Edward Lear was always in contact with naturalists, especially as a young ornithological illustrator. He certainly provided illustrations for The Zoology of Captain Beechey’s Voyage (1839) and may have had a part in the production of Charles Darwin’s Zoology of the Voyage of HMS Beagle; Robert Peck (The Natural History of Edward Lear, p. 15) writes: “Whether or not he helped Gould, and his wife, Elizabeth, create some of the illustrations for Charles Darwin’s report on the birds seen during the voyage of HMS Beagle, is unclear, but he was certainly close at hand during that exciting time…”
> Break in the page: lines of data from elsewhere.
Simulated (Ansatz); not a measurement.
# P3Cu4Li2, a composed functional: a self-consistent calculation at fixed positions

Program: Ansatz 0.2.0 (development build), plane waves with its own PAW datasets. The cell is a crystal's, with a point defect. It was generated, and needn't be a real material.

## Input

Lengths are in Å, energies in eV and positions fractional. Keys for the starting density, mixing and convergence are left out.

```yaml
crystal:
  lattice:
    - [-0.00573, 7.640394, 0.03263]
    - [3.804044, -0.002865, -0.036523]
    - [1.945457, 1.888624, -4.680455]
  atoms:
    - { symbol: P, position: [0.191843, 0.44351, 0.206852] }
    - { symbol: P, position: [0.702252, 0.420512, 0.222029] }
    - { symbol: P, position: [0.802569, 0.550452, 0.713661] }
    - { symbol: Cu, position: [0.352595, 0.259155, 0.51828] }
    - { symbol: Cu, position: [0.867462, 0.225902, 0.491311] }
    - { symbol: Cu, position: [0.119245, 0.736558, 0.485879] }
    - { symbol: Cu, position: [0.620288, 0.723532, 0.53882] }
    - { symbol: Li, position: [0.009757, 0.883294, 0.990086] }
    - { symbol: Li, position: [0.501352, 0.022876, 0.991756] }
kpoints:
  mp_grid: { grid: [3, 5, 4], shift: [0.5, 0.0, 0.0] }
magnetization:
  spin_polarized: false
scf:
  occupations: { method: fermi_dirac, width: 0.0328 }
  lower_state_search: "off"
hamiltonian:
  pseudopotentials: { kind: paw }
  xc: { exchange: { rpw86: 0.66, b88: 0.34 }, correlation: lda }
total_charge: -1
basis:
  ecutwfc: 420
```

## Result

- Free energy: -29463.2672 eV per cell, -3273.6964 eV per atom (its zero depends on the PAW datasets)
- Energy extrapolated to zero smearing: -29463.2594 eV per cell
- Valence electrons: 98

The Darwin family very probably was familiar with Lear’s nonsensical works, as a letter 28 September 1874 from one of Charles’s sons, Leonard Darwin (1850-1943), to his mother Emma demonstrates:
The preparations for lunch now necessitate another turn on deck At lunch the general wish is to eat as little as possible, as dinner at four comes so soon after it. —an arrangement of meals which the captain says kills the day I think it kills it too much. Crawford is the wit of the party, and generally keeps us laughing; I expect it does not take a big joke to kill here but I think he is really very amusing. Between lunch and dinner I read my Mill which is progressing slowly. After dinner some light book, a pipe, and about the 50th. turn on decks does away with the time till tea, at 7. After tea I never attempt to read, it is so delightfully cool on deck. and rather the reverse below. At 8 o’clock we begin a religious game of whist; then a final turn on deck and so to bed. Yesterday I went aloft for the first time it is rather a scrubious sensation at first; not that I felt giddy actually but only a trifle unhappy What strikes one most is how little the ship below looks, and what a wonder it is that it is not blown flat over. I went on the top gallant yard to look for Madeira, but it was too soon to see it. It is quite beautiful to see the ship cutting through the waves from above; there was not a cloud in the sky and the water was most wonderfully blue.
The word “scrubious” is of course a variant on Lear’s invention of “scroobious” and the way Leonard uses it makes clear that he expected his mother, and probably the whole family, would understand what he was referring to.